Is Data a Mirage?
Here are some thoughts in response to Gerardo Dada’s thoughtful December 25, 2014 LinkedIn post, “The Mirage of Data.” Each numbered statement is quoted directly from Dada’s original post, with our response just below that:
“1. Data only looks at the past”
MindEcology response: True, but that fact alone does not render data useless. Past trends can often be extrapolated to likely future events with high confidence levels, but admittedly they can never be relied on to predict the future with 100% accuracy. At the end of the day, predicting possible futures based on past data is much more likely to get you closer to the truth than completely ignoring the past.
“2. Data cannot answer ‘why’ and fails to capture emotion”

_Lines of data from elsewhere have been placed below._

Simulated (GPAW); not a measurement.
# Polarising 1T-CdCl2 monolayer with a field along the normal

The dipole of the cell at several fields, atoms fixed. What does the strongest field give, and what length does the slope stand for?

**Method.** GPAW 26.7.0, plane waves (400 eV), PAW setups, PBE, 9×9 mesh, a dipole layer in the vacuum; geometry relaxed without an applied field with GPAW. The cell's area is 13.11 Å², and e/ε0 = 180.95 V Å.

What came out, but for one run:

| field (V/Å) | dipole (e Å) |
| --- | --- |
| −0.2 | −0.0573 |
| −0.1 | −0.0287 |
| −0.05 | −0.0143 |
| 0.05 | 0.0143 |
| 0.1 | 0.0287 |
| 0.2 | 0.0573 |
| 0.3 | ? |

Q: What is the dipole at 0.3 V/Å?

MindEcology response: True: we data geeks are quite used to repeating the mantra “correlation is not causation.” But again, this fact doesn’t keep us from leveraging data to make sound decisions. Data doesn’t need to tell us the “why” in order to be an effective predictor of possible future scenarios. Rather, it just needs to show (or not show) statistically significant correlations in order to point towards the best path of effective action. We can leave the “why” to philosophers.
“3. Data is always biased”
MindEcology response: No statement is always true, including this one. Example: if my server log counts 100 visits to my Home page on a given day, we can safely take that to mean 100 visits; not a lot of room for bias (provided that my server log is working properly). However, data gets more biased when we start drawing conclusions about what we “should” do with the data we have collected. For example, it is a well-known bias that we collectively tend to look at the data we want to see – the data that supports our per-conceived notions – rather than looking at the entirety of the data. But it’s important to remember that it’s not usually the data that is biased – it is we, the interpreters of that data – who need to do our best to check our biases at the door as best we can.
“4. We often look at the data we can collect, not the data we need”
MindEcology response: Agreed. A corollary to this proposition: we often look at the wrong data, or worse, we look at data just for data’s sake. A savvy analyst will home in on the small handful of data points that matter to her business decisions and purposefully filter out the noise.
“5. Data makes it easy to confuse correlation with causation”
MindEcology response: Agreed. See above. But again, that doesn’t always matter. We don’t have to know the flow of causation in order to draw conclusions based on correlations. For example: if the data show that my best locations have historically performed better when located within two city blocks of an office park, this fact doesn’t mean for certain that people from the office park are directly bringing me business. The business could very well be coming from somewhere else. That said, if the data shows such a trend across multiple samples with a strong level of statistical significance, I had darn better well not ignore the finding when making future site selection decisions.
“6. The delusion of a single explanation”
MindEcology response: Agreed. Reality is complex and multi-dimensional. Relying on a handful of data points to explain complex realities is tantamount to extreme prejudice or worse, total insanity. However, explanations are often not what are required to make business decisions. If it’s raining outside, I’m going to put on a raincoat in order to stay dry before going out. This would be my likely course of action, regardless of whether the fact that it is raining tells me anything meaningful about why the world is the way it is or how the world works (again, leave that part to the philosophers).
“7. More data is not better data”
MindEcology response: Completely agreed and well said. In fact, almost always, less is more.